Social media strategies for professionals and their firms:
The guide to establishing credibility and accelerating relationships.
By Michelle Golden
Wiley, 2011. 348 pp.
In Social Media Strategies for Professionals and Their Firms Michelle Golden helps the reader think through today’s social media tools: which best suits your purpose and style, and what it takes to succeed with each medium, whether in corporate use or individual use.
Golden is a certified professional facilitator who blogs at Golden Practices Inc. Accounting Today has named her one of the most powerful women in accounting.
In this very well written book she argues that marketers must persuade their firms to abandon most traditional (and ineffective) forms of marketing, including formal corporate ‘messaging.’ She promotes relationship marketing, using LinkedIn, Twitter, Facebook and blogs instead.
She takes on the ‘bottom line’ crowd and those managers who demand, “What’s the ROI of social media?” She responds, that’s a lot like asking, “What is the ROI of your phone?” In either case, she says, that depends entirely on what it’s used for.
Anticipating the entirely predictable (and reasonable) concerns of IT staff and of corporate “brand” hawks, she says that disallowing employees’ use of social media is cutting off the firm’s nose to spite its face. Rather than worrying about the way people spend their time, she says, it’s better to hold people accountable for the end result: Ether they are performing or they aren’t.
When firms and their marketers say they feel rushed to implement a “Facebook strategy” or “LinkedIn strategy,” she advises taking a slower, thoughtful approach. She cautions against considering the mere adoption of any social media channel as the goal. Success requires first specifying what you ultimately seek to accomplish.

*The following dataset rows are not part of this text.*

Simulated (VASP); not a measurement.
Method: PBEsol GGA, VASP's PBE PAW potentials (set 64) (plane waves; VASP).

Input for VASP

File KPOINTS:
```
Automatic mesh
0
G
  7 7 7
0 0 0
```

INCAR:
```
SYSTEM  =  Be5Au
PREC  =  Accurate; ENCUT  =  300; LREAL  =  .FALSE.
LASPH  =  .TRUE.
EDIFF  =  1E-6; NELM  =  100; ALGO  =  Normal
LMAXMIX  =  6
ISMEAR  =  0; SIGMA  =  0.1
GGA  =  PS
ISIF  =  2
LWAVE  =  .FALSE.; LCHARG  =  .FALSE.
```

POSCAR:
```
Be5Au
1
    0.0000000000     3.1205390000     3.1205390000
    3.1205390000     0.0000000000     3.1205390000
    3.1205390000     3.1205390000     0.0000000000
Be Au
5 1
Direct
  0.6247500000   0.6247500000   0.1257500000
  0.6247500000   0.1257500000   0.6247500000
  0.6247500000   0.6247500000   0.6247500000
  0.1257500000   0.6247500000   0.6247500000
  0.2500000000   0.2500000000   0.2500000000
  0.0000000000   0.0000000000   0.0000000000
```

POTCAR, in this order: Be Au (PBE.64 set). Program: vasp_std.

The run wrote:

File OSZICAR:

Some firms mistakenly implemented social media tools as vehicles for one-way content delivery. This practice severely under-uses these tools, she says, and using social media for “broadcasting” suggests the firm and its people are uninterested in relationships, inaccessible, unaware of social media behaviors, or all three.
Golden provides many corporate success stories. More than 20 case studies offer detailed strategies. These include Freed Maxick Battaglia: A CPA firm’s 10-week campaign to attract new business; Mark Bailey & Co., Ltd.: An ongoing campaign for audits of small, public companies; McKonly & Asbury: An approach to earning the trust of, and business from, local family-owned businesses; and Tracy Coenen’s Fraud Files blog, which established her niche in a fraud and forensic practice.
Like Dan Schwabel, Chris Brogan, and Erik Deckers and Kyle Lacy, Golden discusses what to do, and what to avoid, when branding oneself individually. Presenting oneself online in a corporate-like, sanitized, inauthentic way is doomed to fail. Authenticity is a core value, and the online community generally rewards usefulness and altruism. Trust, transparency, and giving freely to the community are core to social capital.
In the book’s second half Golden details how to set up and use social media tools. She discusses the importance of using LinkedIn, in part because it’s highly searchable and well ranked in Google. She advises using Twitter not so much to talk about yourself, but to share information that can help others and to go out of your way to name others outside of your organization.
She explains how to use social bookmarking sites like Delicious, Digg.com, Alltop.com, Friendfeed, and Stumbleupon to collect and tag content relevant to your industry. Search for content already tagged in useful ways, then filter and share that information through bookmarks of your own.
I found Social Media Strategies to be thorough, well organized, and satisfying. I believe it has helped me create a more effective online presence.